Finally, the history of labour movements during the First World War has also featured prominently in general popular and social histories of the Australian home front during the war. As noted earlier, Ernest Scott’s volume of the Official History must be included in this category, alongside other key works by Joan Beaumont,[44] Michael McKernan,[45] and Stuart Macintyre.[46] In addition, wartime experiences have often featured briefly in more publicly accessible histories of the labour movement, such as Joe Harris’s The Bitter Fight: A Pictorial History of the Australian Labor Movement,[47] Wendy Lowenstein’s and Tom Hill’s Under the Hook,[48] and Sean Scalmer’s The Little History of Australian Unionism.[49]

Case studies

The history of labour movements in Australia during the First World War also features prominently in various focused studies. Such studies can generally be divided into several key categories: union and movement studies, biographical studies, community-oriented studies, and event-focused studies. Trade union and labour movement histories in particular have long formed the backbone of Australian labour history and they contribute some of the most revealing analyses of labour movements during the First World War.
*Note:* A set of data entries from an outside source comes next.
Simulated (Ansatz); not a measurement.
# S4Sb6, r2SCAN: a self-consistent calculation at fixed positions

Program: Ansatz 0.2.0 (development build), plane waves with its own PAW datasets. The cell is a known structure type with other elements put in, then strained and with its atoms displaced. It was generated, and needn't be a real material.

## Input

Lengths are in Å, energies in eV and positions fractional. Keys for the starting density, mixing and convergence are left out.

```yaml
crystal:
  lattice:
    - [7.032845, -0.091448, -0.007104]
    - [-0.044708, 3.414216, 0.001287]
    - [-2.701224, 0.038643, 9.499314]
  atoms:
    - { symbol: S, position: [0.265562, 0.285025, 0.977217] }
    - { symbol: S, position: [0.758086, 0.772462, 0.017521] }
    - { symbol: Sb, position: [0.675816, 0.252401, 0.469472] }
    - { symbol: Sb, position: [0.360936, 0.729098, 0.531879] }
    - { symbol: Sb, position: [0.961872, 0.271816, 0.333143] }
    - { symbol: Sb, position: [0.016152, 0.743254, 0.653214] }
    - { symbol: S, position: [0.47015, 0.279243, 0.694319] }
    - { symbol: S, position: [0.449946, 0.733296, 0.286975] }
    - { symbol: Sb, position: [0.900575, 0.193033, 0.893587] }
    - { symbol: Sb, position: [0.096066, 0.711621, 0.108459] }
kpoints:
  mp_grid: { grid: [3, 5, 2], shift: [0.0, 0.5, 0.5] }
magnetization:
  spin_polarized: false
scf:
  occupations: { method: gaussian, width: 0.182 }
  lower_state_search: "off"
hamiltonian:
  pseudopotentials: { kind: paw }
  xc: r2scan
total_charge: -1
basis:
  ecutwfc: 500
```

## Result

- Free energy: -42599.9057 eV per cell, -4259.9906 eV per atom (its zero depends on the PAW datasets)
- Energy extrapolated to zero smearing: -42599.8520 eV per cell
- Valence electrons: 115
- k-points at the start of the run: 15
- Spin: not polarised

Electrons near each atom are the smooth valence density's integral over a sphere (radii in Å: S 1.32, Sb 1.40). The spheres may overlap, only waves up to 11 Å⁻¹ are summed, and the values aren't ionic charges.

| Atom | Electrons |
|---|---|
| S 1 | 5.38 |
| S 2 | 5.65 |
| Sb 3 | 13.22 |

The history of the Industrial Workers of the World in Australia during the First World War has also captivated the attention of numerous Australian historians. Frank Cain’s The Wobblies at War, first published in 1993, focuses exclusively and in detail on the history of the IWW in Australia during the First World War.[50] Ian Turner’s Sydney’s Burning also focuses on the IWW during the war, but Turner focuses his attention primarily upon the "IWW Twelve" (also known as "The Twelve" and "The Sydney Twelve") – a group of IWW members who, in September 1916, were arrested and charged with treason, arson, sedition and forgery.[51] Verity Burgmann’s Revolutionary Industrial Unionism provides a broad history of the IWW, and Burgmann dedicates several detailed chapters to the First World War.[52] This scholarly treatment on the IWW is valuable because, unlike the broader analyses explored below, these works typically concentrate attention on the treatment of a specific labour organisation during the First World War. To a large extent, the IWW stood somewhat apart from the activities of the labour movement in Australia in general. Whereas the labour movement sought to operate within the social and legal structures of the nation, the IWW generally sought to fight against those structures. A key value of those historical analyses is that they show how the labour movement responded to conservative attempts to attack individual elements, and indeed, how those responses served to strengthen the movement as a whole. For example, when the IWW Twelve were convicted, individual labour organisations around Australia rallied to campaign for their cause.[53]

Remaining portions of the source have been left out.